When I walked by the homeless man sleeping on a bench, I couldn’t believe he was passed out on such a busy street in downtown Washington, D.C. Then I did a double take. There was something about his feet. Maybe it was the fact he wasn’t wearing any shoes.
Then I saw the scars.
On an edge of sidewalk outside of Catholic Charities is a seven-foot-long sculpture of a homeless man shrouded in a blanket lying on a narrow park bench. “Homeless Jesus” is only identifiable by the crucifixion wounds on his feet.
The best art makes us feel. Sculptor Timothy P. Schmalz’s “Homeless Jesus” is both beautiful and convicting.
If I hadn’t have noticed the feet, I could have just as easily passed it. I might have never seen it at all.
That’s the point.
I immediately recalled the last part of Matthew 25:40: “‘Truly, I say to you, as you did it to one of the least of these my brothers, you did it to me.’
What if the homeless man on the bench stood and addressed me? What if I didn’t know who he was? Would I lecture him about the importance of a man his age getting a job? He’s probably a substance abuser. Could be mentally ill. Where did he go wrong to end up in a place like this?
Sometimes I make the right call and offer a little help. Too often, I tell myself it’s just better for me to keep my head down, get back to the office and pray the homeless guy doesn’t speak to me.
We commonly refer to such conduct as “turning a blind eye,” but it’s really nothing more than refusing to see a need right in front of us.
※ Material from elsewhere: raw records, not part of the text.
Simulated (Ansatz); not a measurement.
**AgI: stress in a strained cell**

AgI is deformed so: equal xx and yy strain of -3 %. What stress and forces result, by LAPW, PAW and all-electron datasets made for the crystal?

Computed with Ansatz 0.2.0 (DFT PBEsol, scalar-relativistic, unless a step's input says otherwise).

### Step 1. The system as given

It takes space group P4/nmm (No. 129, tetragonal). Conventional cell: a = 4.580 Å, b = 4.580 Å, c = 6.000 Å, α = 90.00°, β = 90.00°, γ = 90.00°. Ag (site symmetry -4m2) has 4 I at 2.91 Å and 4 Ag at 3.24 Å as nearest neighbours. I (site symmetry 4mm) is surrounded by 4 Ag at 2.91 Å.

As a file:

When it comes to my politics and perspectives, I’m not a bleeding heart, but I am trying to find mine. For much of my career, I’ve been confident in my guiding principles to a fault. I told myself that if I followed the rules and applied them to the facts, I’d reach conclusions that were accurate and just. I didn’t feel the need to really see the impacts of those conclusions or those of previous generations; I simply wanted to win the argument. Over time, I’ve come to realize life requires both vision and precision.
Fatherhood has softened my harder ideological edges. My sons pattern what they see in me. I wonder whether that means they learn to stop for the man on the bench or pass him without a second thought? I need to be as confident in the answer to that question as I am my public policy ideas.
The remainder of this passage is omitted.